What Is Learning Agility? (And How To Emphasize It During an Interview)

By Indeed Editorial Team

Published April 14, 2022

The Indeed Editorial Team comprises a diverse and talented team of writers, researchers and subject matter experts equipped with Indeed's data and insights to deliver useful tips to help guide your career journey.

Learning agility is an openness to experiences that allows employees to remain flexible during their workday. The set of skills that comprise learning agility can make leaders more effective in both teaching skills to others and continuously improving in their careers. Understanding more about learning agility can help you prepare for a leadership position in your industry. In this article, we define learning agility, list ways you can improve it and explain how you can emphasize this skill during an interview.

What is learning agility?

Learning agility is a person's orientation toward and ability to learn new things. Rather than being a single skill that someone can develop, learning agility is a set of skills that make a leader more flexible and experienced in navigating unpredictable circumstances and training others to do the same. Some skills that learning agile employees have often include:

  • Communication skills: Agile learners are adept at communicating their needs and experiences to others. As leaders, they understand how to illustrate steps and requirements for particular work processes to employees.

  • Adaptability: Employees who have learning agility skills are adaptable when experiencing both new and common situations during work. They understand how to adapt to unfamiliar circumstances, workspaces and people while accomplishing their duties.

  • Listening skills: Learning agile employees often actively listen as much as they communicate. This enables them to listen to employee requests appropriately to make informed decisions.

  • Eagerness to learn: A learning agile person is eager to undergo new experiences and develop improved skills in the workplace. Even if they have the opportunity to learn skills unrelated to their current job, someone who's learning agile is typically eager to improve in as many areas as possible.

Related: What Are Skills? (With Tips on How To Improve Them)

How to improve learning agility

If you want to learn how to improve your learning agility, consider some of the following steps:

1. Learn from mistakes

Considering each mistake to be a learning opportunity can help you develop the skills you need to become an agile learner. An important aspect of being an agile learner is finding opportunities to learn skills, both inside and outside of a work environment. Failing at a task or being less efficient than you could have been can present an opportunity to learn by showing you what steps led to that outcome. Consider documenting both successes and failures so that you can learn substantially from both.

2. Encourage work challenges

Being an agile learner typically includes a desire to challenge yourself during work. Testing yourself in work settings can entail multiple components, such as accepting more responsibilities as a leader, managing challenging projects or accepting new objectives. Experiencing difficult challenges and working to overcome them can be a great way to show potential employers that you're willing to adapt to and learn from new positions.

Related: How To Show You're Willing To Learn on a Resume (With Tips and Examples)

3. Seek continuous improvement opportunities

Another important aspect of a learning agile employee is their desire to continuously improve. Continuously improving yourself could entail seeking more tasks, accepting different tasks entirely or registering for training sessions with experts. Working on skills outside of your normal skill set can show both current and future managers that you're eager to learn and succeed in new environments.

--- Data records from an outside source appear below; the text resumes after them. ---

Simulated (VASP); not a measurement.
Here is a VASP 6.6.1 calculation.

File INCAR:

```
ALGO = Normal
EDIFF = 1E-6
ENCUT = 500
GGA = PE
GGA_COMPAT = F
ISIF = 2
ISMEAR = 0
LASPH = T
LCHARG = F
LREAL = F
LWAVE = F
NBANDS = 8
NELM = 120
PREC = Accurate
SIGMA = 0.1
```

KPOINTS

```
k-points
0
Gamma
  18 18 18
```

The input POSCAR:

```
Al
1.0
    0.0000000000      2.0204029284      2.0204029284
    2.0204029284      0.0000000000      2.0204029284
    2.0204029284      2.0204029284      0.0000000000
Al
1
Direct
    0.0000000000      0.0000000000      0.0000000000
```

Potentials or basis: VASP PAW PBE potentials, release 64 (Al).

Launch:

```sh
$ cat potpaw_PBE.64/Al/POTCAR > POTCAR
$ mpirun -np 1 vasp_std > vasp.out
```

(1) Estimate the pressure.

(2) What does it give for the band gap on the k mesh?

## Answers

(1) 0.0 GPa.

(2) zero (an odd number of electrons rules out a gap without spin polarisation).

Related: 15 Professional Skills (Plus Definition and Tips)

How to emphasize learning agility during an interview

If you want to learn how to emphasize your learning agility skills during an interview, consider some of the following steps:

1. Recount your relevant experience

To accurately describe your preparedness within challenging situations, try to recount some of your relevant experiences during an interview. A learning agile team member prepares for many kinds of challenges throughout their workday. Showcasing your various skills through anecdotes can demonstrate to your interviewer that you can handle unique situations within a new role.

Related: Multitasking Skills: Definition and Examples

2. Describe difficult circumstances

To show your potential employer that you understand how to handle difficult situations, describe times where you encountered less than optimal circumstances. This might be a story regarding a difficult circumstance, a time when you felt unprepared or how you handled a situation with an antagonistic peer or customer. Illustrating your reaction to difficult situations can highlight your ability to react positively to stressful situations.

3. Highlight learning opportunities you've sought

You can also emphasize your learning agility to hiring managers by talking about any learning opportunities you've recently sought at work. These can be through new challenges you've experienced, training sessions you've undergone, times where you've succeeded or moments in which you've failed. This helps illustrate that you know how to derive lessons from different work situations, even ones in which you didn't receive attain the outcome you desired.

4. Discuss your responses to uncertainty

Employers who want learning agile employees look for professionals who have a calm, organized approach to unpredictable work situations. Explaining times when you've worked under uncertain circumstances can help give your potential employer some examples they can use to evaluate your learning agility skills. Consider using the STAR method when explaining your answers to their questions. The STAR method involves these four steps when answering a question:

  • Situation: In your first step, explain the situation you encountered, including your role and what peers were available to help you. This gives your potential employer sufficient context so they can understand the entire situation you experienced.

  • Task: After giving your employer some context, describe your responsibilities in the matter. Include exact details like quotas or specific expectations your manager set for you.

  • Action: Next, describe what actions you took to overcome the challenge. This can include the methods you used and whether they were new to you.

  • Results: Finally, explain to your interviewer how that situation concluded and whether you were successful. As an agile learner, include what lesson you learned from that challenge, regardless of whether you succeeded.